Damaged Goods - Surprising Finds About Recycling 


A new study suggests that recycling habits may be influenced by the condition of the papers, cans and other recyclable goods being handled. United States trends are pointing towards lower inclination to recycle in cases where a can is dented or paper is smudged and dirty, highlighting an unexpected sensibility that is reducing recycling rates and holding back countries like America at 60% capacity for many of their recyclable materials.

damaged goods


Facts and Figures – the Why of It All

Many people seem to be choosing to trash recyclable goods when their perceived value, shape or condition has been compromised, but why do people have this sensibility? Recycle bins are becoming more available by the month, but what happens when recycling bins are dismissed in favour of the rubbish bin?

It's important to note that the condition of a can or paper does not actually inhibit the recycling process. Cans are crushed, stripped and repurposed, and paper materials can be reused with any number of smudges and tears. This tells us that the condition of recyclable goods come from unconscious habits and misunderstandings about the fundamental principle of recycling materials, or that some would rather throw recyclables away rather than go to the effort of washing and putting into a recycling bin.

Information initiatives have had some impact. Studies were undertaken using a small pool of University students measuring their natural habits in what they recycled and what they didn't, and why. Since the condition of a recyclable good will not usually get in the way of the actual recycling process, informing people about their misconceptions can gradually help to stop the statistical bleedings on the recycling front. Countries that boast the highest rates of recycling are those countries that have a firm investment in, and grasp of, the recycling process. This tends to correlate with countries that have the largest supply of recycle bins, but a surplus of recycling bins alone can't stop this deep-seated misunderstanding of the recycling process.
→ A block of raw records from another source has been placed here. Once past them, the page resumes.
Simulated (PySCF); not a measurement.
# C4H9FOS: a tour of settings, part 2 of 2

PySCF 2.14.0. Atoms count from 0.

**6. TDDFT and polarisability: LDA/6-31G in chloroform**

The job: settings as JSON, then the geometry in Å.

Everyone can do their part by maintaining the condition of their own recyclable goods so that a family member, friend or co-worker doesn't neglect to recycle a tin can because it was unceremoniously flattened and left idle aside. If the condition of recyclable goods can impact the level of recycling, it falls down to citizens who care about reusing and repurposing their materials to keep those materials in good condition to precipitate better recycling averages, while a larger information initiative works to educate people away from their staunch sensibilities so that more recyclable goods can find their way into more recycling bins.

flattened can

Every Person Can Make a Difference

Recycling processes are still developing and innovating new and exciting ways of making recycling more efficient and more sustainable, but the foundations of recycling are lost to many communities, and these foundations need to be reiterated in those communities suffering declines in recycling rates and recycling awareness. That dented aluminium has been putting a 'dent' in recycling rates is systemic of a much greater problem that lies in misunderstanding the core principles and practicalities of recycling. Areas that are being affected by this can launch information campaigns and take the personal responsibility of maintaining the condition of their own recyclable goods in the meantime, but larger initiatives may be necessary in countries like the United States and the UK where this sensibility has permeated on a large scale and may require some well-meaning public service campaigns aimed at righting this wrongheaded notion and correcting these harmful, wasteful habits. After all - recycle bins are only useful when they are actually being used.